Plenty to Consider with the Adoption of Multicloud
If you rely on the cloud for your organization’s IT infrastructure, you already know the value of having offsite servers for your infrastructure. Those ready to take the next leap are considering the adoption of multicloud for a variety of reasons.
Multicloud may appeal to organizations that want as many choices as possible to exploit the cloud. Using multiple cloud providers offers core advantages, which in the past worked as disadvantages. Today, organizations like yours can avoid vendor lock-in, they can pick and chose/mix or match strengths of cloud providers to their specific needs, they see more reliability and see less downtime by spreading their bets, and they can uphold stronger data governance.
The hybrid cloud like Microsoft Azure is often used synonymously with multicloud by many organizations. Multicloud is a subset of hybrid cloud. Companies are struggling to get the most value out of cloud in general, and multicloud may be the answer for some.
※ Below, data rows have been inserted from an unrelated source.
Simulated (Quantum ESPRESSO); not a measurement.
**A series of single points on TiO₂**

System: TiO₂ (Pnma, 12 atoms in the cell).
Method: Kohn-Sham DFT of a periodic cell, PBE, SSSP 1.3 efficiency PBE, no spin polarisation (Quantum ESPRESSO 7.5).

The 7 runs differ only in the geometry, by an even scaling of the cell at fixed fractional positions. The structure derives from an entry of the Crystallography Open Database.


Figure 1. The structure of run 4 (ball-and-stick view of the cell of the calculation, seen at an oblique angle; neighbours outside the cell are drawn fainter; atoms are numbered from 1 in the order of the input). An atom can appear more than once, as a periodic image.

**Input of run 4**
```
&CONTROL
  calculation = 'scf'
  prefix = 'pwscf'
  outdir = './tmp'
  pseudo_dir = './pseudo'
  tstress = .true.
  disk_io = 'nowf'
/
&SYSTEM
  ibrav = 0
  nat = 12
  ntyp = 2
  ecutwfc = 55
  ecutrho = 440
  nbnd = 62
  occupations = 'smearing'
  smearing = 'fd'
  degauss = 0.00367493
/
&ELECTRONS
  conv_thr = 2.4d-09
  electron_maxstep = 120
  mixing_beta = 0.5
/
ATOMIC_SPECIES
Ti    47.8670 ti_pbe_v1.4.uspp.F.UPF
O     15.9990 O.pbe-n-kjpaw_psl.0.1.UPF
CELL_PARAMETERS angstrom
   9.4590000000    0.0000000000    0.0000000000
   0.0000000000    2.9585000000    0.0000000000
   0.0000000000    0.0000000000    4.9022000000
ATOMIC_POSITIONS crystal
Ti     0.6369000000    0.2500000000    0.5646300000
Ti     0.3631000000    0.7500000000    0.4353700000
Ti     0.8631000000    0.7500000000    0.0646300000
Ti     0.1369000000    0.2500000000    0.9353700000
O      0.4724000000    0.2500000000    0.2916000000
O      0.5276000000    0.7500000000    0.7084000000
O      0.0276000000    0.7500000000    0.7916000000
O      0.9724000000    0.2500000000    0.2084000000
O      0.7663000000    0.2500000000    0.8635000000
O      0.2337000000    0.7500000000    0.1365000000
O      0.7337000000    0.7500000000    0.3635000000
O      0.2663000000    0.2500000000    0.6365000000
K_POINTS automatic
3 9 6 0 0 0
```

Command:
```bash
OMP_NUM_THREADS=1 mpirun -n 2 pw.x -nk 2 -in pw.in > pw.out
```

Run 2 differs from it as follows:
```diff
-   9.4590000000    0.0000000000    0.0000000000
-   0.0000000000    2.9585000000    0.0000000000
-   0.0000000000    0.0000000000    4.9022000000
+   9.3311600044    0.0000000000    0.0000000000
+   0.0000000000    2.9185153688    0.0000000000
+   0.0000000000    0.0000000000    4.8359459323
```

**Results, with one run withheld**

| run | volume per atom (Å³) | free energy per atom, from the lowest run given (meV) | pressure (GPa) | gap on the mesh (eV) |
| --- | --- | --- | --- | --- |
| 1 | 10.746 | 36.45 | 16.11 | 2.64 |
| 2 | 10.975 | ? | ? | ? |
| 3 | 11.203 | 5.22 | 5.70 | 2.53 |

There are downsides to locking in to one cloud provider. Locked-in organizations are limited to the specific services that their vendor offers, even if their legacy systems have many moving parts that do not fit well with a single provider. The advantage, of course, is simplified integration, and you will lose some of the benefits of each respective suite’s product offering if they’re adopted separately.
If you do decide to adopt a multicloud strategy, keep in mind that it takes much more planning than a locked-in plan. It should include well thought out and actionable steps regarding business need for multicloud and details on how private clouds and public clouds can most efficiently be stitched together to create your singular network.